Students sometimes make the mistake that every little uncertainty is going to render an agreement not a contract and unenforceable.  That is a serious mistake.  It is probably impossible for two people to get every detail of an agreement committed to paper.


§ 33. Certainty


(1) Even though a manifestation of intention is intended to be understood as an offer, it cannot be accepted so as to form a contract unless the terms of the contract are reasonably certain.

(2) The terms of a contract are reasonably certain if they provide a basis for determining the existence of a breach and for giving an appropriate remedy.

(3) The fact that one or more terms of a proposed bargain are left open or uncertain may show that a manifestation of intention is not intended to be understood as an offer or as an acceptance.


We’re not going to play games with agreements that parties really meant to make.  Don’t get caught up with the general language of this section and conclude that lots of agreements will be fatally vague.  We’ll fill lots of gaps.  If we didn’t, enforceable contract would be super scarce.


A hypothetical


Homer Owner wants a garage built in his backyard.  Betsy Builder comes over to look at Homer’s backyard and think about what requirements Homer wants.  They talk about a lot of details and Homer takes copious notes.  After a couple of hours, Betsy says she can do the job for $40,000 starting the first of the month, and Homer says “That’s good” and they shake hands.  Then Betsy says she’ll draw up a formal contract over the weekend.  They shake on that too.  But then, Homer finds out that Carl Contractor could do it for $35,000.  Homer tells Betsy to buzz off, and Betsy sues Homer for breach.  Will Betsy recover?  The parties’ intentions were important.  If they both intended to make a contract when they shook hands, they’ve probably done it.  If neither of them intended to make a contract, and they both intended that only a formal writing would constitute a contract, then there is no contract and Betsy doesn’t recover.  If Betsy’s intent was contract and his wasn’t, we have an objective mutual assent problem.  We would ask which intent we prefer.  We must look at the objective manifestations of intent.

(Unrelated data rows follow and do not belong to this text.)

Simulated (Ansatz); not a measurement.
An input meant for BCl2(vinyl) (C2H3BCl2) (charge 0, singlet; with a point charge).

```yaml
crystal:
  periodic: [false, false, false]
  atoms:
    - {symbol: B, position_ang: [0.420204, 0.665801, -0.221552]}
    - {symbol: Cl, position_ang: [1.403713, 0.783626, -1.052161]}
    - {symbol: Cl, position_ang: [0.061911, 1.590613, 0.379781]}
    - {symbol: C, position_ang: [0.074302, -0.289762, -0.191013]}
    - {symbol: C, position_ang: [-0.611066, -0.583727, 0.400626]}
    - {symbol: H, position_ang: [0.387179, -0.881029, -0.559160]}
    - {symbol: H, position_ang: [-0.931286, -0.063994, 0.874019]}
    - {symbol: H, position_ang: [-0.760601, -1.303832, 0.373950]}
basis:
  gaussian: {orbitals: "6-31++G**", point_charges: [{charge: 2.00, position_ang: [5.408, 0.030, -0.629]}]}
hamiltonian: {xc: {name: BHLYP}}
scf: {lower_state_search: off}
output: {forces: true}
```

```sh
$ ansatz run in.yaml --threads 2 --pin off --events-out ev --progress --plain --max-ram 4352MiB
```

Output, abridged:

How does this differ from Billings v. Wilby?  The subcontractor was entitled to damages for lost profits.  In Billings, it was a public job where everything had been written down and both parties had a copy of the writings.  There was nothing left to squabble about.  The subcontractor says that they’ll do the job at a certain price.  There are no “potential deal upsetters left unsettled”.  The surrounding circumstances allow you to find that the parties intended to make a contract, and thus did make a contract.


The hypothetical has a much weaker case for the existence of a contract.


Empro Mfg. Co. v. Ball-Co Mfg., Inc.


These are negotiations about the sale of a middle-sized business.  The sale price will be about $2.5 million.  The seller is interested in selling, the buyer is interested in buying.  Negotiations go along and a letter of intent is prepared by the buyer and signed by both parties.  After that, the seller decides that the negotiations haven’t panned out the way the seller wanted them to pan out.  The seller says, “No dice, this is off.”  But the buyer says, “No way!  We had a deal!  We’re suing you!”


But the court says that there was no contract here.  Why not?  Both sides did sign a document called a “letter of intent”.  The buyer made it clear in the letter of intent that the deal was subject to approval by their board of directors and shareholders.  The shareholders could disapprove of the deal for any or no reason.  What does that do?  It makes the buyer’s promise illusory.  It seems that there is no consideration for any promise the seller made, and so the seller is free to walk.  It seems the seller got nothing in exchange for what it promised.  But the thing is that there is consideration for the seller’s promise: $5,000 down.  Adequacy of consideration is immaterial, so this is valid consideration for the seller’s promises.


However, the court gets out of this by finding that the parties didn’t intend to be bound to a contract.


What did the buyer’s lawyer have in mind when they drafted the letter of intent?  Did they think it was binding on someone?  They did a poor job of making the letter binding on the seller.  It seems that the buyer’s lawyer didn’t have a good understanding of the situation.


When you’re trying to make a deal, a good way to do it is to start with something.  Sometimes it’s easiest to start with something and then keep marching along and leave the most difficult thing to the end.  A problem with that is that the parties may misunderstand each other.  You can only talk about one thing at a time, so you do reach agreements on some terms.  To the parties, they may seem like binding agreements.  The best understanding is that they are not binding until the last “deal upsetter” is agreed upon.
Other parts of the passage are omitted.